This is for readers working on EU hydrogen policy or project finance who need to see how the rules play out in practice. A serious referee could check the modeling and ask for the missing validation steps. I would send it to review if the methods section holds up, because the topic affects real investment decisions even if the novelty is incremental.

Referee Report

2 major / 2 minor

Summary. The manuscript analyzes the effects of EU renewable power sourcing rules (additionality and temporal correlation) on green hydrogen production from the electrolyser operator perspective. It models multiple production system designs incorporating PPAs, storage, and offtake contracts across European bidding zones, concluding that PPA/storage upsizing mitigates risks at higher cost while relaxed temporal correlation and greater offtake flexibility simultaneously lower costs and increase robustness without exceeding emission intensity thresholds.

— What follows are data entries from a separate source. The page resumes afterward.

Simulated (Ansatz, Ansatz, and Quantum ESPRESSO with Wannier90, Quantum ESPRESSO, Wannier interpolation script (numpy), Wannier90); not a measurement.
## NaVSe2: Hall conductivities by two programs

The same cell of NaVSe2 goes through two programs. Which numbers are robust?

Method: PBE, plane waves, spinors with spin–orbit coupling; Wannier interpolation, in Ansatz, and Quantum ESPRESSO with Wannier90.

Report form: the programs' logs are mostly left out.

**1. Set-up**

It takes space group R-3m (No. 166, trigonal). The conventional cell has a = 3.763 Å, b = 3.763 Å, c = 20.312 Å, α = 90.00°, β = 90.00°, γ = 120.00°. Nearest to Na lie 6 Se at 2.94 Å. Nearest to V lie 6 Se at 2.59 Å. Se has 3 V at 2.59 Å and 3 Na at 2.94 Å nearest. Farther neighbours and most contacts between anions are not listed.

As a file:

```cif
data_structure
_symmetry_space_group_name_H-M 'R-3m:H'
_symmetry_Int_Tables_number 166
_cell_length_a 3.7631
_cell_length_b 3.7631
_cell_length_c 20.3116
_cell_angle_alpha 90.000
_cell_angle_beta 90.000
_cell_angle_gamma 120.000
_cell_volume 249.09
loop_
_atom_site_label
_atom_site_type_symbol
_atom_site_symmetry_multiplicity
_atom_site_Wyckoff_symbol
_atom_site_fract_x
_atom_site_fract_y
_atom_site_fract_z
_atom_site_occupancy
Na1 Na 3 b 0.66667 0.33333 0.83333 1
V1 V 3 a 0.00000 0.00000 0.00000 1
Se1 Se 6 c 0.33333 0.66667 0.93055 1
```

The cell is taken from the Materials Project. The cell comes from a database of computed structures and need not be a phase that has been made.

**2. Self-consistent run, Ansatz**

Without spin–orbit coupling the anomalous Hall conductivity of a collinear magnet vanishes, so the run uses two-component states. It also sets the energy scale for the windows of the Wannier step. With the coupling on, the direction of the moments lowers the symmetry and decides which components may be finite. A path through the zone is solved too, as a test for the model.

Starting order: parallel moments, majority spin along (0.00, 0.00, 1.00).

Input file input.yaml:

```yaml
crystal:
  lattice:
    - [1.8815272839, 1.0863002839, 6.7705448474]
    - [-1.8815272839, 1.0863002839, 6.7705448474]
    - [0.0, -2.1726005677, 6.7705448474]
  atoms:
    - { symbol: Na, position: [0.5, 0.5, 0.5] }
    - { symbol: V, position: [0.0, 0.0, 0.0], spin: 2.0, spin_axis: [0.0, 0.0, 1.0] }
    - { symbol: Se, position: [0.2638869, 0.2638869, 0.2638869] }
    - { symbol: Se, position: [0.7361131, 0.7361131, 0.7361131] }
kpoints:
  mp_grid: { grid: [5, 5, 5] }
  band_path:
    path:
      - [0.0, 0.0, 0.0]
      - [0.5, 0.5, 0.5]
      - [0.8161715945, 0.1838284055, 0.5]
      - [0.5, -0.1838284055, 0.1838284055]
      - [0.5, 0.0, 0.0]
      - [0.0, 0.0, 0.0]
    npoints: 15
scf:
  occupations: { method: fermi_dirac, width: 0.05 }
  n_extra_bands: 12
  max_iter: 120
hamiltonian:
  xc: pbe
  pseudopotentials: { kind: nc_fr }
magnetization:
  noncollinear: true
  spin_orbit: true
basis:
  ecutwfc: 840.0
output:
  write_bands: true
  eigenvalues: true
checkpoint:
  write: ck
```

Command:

Significance. If the simulation results are robust, the work supplies quantitative evidence that could support advancing the 2026 review of sourcing rules to accelerate green hydrogen deployment. The multi-paradigm design approach for assessing business risks from PPA uncertainties is a constructive framing, though its policy relevance hinges on model fidelity to real grid and emission dynamics.

major comments (2)

[Modeling and Results sections] The central claim that relaxing temporal correlation does not result in exceeded emission intensity thresholds (abstract and results) depends on the internal representation of PPA constraints, storage dispatch, offtake flexibility, and bidding-zone grid mixes. No validation against real dispatch data, comparison to marginal vs. average emission factors, or sensitivity analysis is described, making the finding potentially sensitive to untested modeling choices rather than a general property of the rules.
[Methods and Case Study sections] The production-system simulations are presented without disclosed input data, parameter sources, or cross-validation to actual European bidding-zone operations, which is load-bearing for the quantitative cost and robustness comparisons across design paradigms.

minor comments (2)

[Abstract] The abstract would benefit from naming the specific bidding zones modeled and reporting the magnitude of cost or robustness changes (e.g., percentage reductions).
[Introduction and Methods] Notation for emission intensity thresholds and temporal correlation windows should be defined consistently when first introduced.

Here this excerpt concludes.